McLaren begins task to improve flawed 2013 car

"We have some modifications to the car"

By GMM

21 March 2013 - 13:29
McLaren begins task to improve (...)

McLaren is pressing ahead with plans to improve the new 2013 car, as suggestions last year’s winning model could be resurrected begin to fade.

Despite struggling markedly with the radical new MP4-28 in Melbourne, the flawed silver machine is parked in the Sepang garage this weekend and will not be retired any time soon.

"It’s better to stick to the plan in terms of developing what we have to improve what we have — that’s always the way forward," Jenson Button told Sky.

Indeed, the Woking based team is known as perhaps the best team in F1 at continual car development, and the need for all those skills is now greater than ever.

It has already begun.

Sporting director Sam Michael told reporters on Thursday that previously unscheduled developments for the car have arrived in Malaysia for experimental testing.

"All our energy is going into the current car and understanding it," he said.

"We have some modifications to the car. We have two lines of new parts, one is normal development that would have come anyway, and then we have some experimental stuff to work through on tyre degradation, some of which are back-run test items to help us further understand the car. We will definitely be doing some specific tests during the weekend at Malaysia, and we have managed to do some work in the last few days.

"Whether that will resolve the problems in terms of our competitiveness I really can’t tell you to be honest because I don’t know yet."

Pulling out the winning 2012 car might seem like an easy and obvious solution, given the fact that most teams on the grid simply evolved their existing cars for the new season anyway.

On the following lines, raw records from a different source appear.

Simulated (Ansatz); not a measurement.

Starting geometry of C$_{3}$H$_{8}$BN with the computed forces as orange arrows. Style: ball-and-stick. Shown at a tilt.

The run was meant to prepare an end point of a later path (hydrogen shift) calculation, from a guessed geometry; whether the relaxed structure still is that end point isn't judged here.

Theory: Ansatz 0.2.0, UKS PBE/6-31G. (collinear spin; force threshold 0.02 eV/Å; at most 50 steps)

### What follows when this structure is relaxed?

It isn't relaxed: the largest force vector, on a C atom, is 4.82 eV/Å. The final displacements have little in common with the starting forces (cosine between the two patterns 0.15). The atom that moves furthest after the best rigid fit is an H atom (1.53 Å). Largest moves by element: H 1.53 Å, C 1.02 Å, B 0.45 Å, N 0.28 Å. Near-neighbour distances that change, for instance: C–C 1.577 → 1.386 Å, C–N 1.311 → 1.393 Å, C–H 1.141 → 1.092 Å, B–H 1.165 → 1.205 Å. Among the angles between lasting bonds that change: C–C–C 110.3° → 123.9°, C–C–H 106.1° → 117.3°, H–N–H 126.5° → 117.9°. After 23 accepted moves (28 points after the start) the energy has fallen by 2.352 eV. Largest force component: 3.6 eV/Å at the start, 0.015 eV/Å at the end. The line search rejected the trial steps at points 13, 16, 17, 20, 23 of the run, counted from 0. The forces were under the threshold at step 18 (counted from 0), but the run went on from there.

But Anthony Rowlinson, editor of F1 Racing magazine, said it’s not quite that simple.

"They would have to re-crash test the MP4-27, have a new front wing that’s compliant with the new technical regs, have a new underfloor that’s compliant with the new technical regs.

"That in itself is a big job and then they’d arrive, say in Spain for the Spanish GP, with a car they hadn’t tested, they hadn’t run, so they’d probably be in no better a situation than they are now," he explained.